In 1995 I was just beginning my exploration into actually making hip-hop. I grew up in Columbus, but was living in Springfield, Oh at the time going to school. Inkwel and I had formed Greenhouse Effect during late night freestyle sessions, been to the studio a couple times, but had yet to put out any recorded material or even do a real show. It would be quite some time before either of those things happened. At that time our main focus was to just be a part of it in any way possible, which was easy in Springfield since we lived there, but easier said than done in Columbus, which was 45-minutes away. As far as Columbus went, we were strictly observers.
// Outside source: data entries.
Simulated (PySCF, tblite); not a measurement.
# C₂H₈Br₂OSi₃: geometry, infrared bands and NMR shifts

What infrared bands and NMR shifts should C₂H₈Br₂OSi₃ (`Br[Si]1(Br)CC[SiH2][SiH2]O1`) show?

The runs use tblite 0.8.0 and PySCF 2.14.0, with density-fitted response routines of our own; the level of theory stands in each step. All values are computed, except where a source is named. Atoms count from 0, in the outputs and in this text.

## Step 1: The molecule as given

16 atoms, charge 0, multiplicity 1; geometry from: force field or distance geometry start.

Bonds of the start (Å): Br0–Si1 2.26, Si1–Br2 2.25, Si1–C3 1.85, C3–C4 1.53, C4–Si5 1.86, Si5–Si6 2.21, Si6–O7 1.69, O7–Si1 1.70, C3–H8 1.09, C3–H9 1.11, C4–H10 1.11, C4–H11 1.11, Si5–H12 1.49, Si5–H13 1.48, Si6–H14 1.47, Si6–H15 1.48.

Part of our experience at the time was visiting Columbus every chance we could get to catch shows and learn about the scene. Everything was so new then and the Columbus hip-hop scene was the closest any of us would get to being at a New York park jam. The scene was so raw; DJ battles, emcee battles, shows in weird places (because venues didn’t really allow local hip-hop in the doors in those days). I would come to Columbus to visit my family almost every other weekend and find time to dig for records there as well. One of the record stores I would visit was The Groove Shack.
Around that time, the public access channel started airing a show called The Groove Shack, a 30-minute show that featured the record stores’ monthly open mic. If you were just getting into hip-hop around 1993-1994 and turned on your television and saw a room of 100 people packed wall to wall, freestyling at a high level, and battling I guarantee you it would be something you would never forget. I know this was the case for me so I made up my mind then and there that I had to visit one of these open mics.